Another standout performance lies within the mysterious mask of Kiza. While we won’t spoil any of her fascinating backstory and excessive trials within this review, the way that Christopher molds her into a villain almost tailored exactly to fit Master Luke Skywalker is impeccable, and if there’s any doubt about the amount of pain that can be held within the dark side of the Force…she puts those thoughts to rest. On the other side of the coin lies Komat. A redeemed Acolyte that plays a pivotal role in Luke and Lando’s quest, Komat showcases just how different two seemingly identical paths can become because of a single act of mercy.
Finally, a fairly massive space in the book (and the back cover) is occupied by none other than Ochi of Bestoon. Tasked with making life difficult not only for our beloved protagonists, but also for all those unfortunate enough to work alongside him, Ochi spends the book violently dismissing everyone that would keep him from his ultimate task. This unflinching determination crafts him as one of the most viciously driven villains we’ve seen in quite a while. But for some, Ochi’s inability to elicit any form of compassion may have you wishing for the deserts of Pasaana to appear sooner rather than later.
On the whole, it’s rare for so many characters to leave such solid impressions in a book driven so intensely by the machinations of its plot, but there are enough individual moments and revelations to make this cast one you’ll want to revisit in many projects to come.
Despite its lack of use in the modern Star Wars Canon, there is something incredibly apt about the phrase Expanded Universe. The best books and comics in our favorite fictional galaxy do just that, after all: they clasp onto minor events, characters, or strands of mythology and expand them with new stories, ideas, and, well…certain points of view.
Shadow of the Sith does precisely this as it expands both the lore of the Sequel Trilogy as well as the history of the Sith in a more comprehensive way than any other book in quite some time. Christopher expertly borrows characters and artifacts from a number of Star Wars works throughout the novel and elevates them in a way that feels as though he’s coloring in the pre-established lines.
Why was Rey left on Jakku?
What is hidden behind Kiza’s mercurial mask?
How did Ochi get that dagger in the first place?

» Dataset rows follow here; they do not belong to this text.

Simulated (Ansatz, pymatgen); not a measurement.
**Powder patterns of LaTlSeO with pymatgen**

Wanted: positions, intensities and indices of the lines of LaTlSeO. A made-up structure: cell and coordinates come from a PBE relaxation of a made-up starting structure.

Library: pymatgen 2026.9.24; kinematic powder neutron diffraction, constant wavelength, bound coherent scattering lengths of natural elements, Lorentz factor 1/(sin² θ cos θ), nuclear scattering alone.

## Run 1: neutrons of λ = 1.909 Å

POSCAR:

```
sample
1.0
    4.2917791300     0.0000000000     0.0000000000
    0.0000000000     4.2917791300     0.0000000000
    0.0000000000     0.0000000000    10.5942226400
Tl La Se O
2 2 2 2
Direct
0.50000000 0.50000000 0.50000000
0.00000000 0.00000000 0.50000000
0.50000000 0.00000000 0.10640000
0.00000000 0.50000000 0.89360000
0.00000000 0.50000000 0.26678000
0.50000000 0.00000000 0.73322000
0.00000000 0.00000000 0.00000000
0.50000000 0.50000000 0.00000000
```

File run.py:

All of these questions and more are answered within Christopher’s pages, and you can almost feel his authorial glee as each piece of a previous work receives new life. What may have accounted for a single interlude in Aftermath or a split-second prop in The Rise of Skywalker can lead to chapters of intrigue and exploration, and it’s within this type of worldbuilding that Christopher’s best work is shown.
The worldbuilding, however, is showcased not only within preexisting forms, but also in Christopher’s magnificent attention to detail within his own creations. Every ship, creature, weapon, and artifact is described with such detail that you can’t help but assume you’ve seen them all on screen at some point. These relics are so real within the eye of Christopher’s mind that they practically jump off the page, and their retroactive importance within the story of the Skywalker Saga can’t help but enhance your memory of the films themselves.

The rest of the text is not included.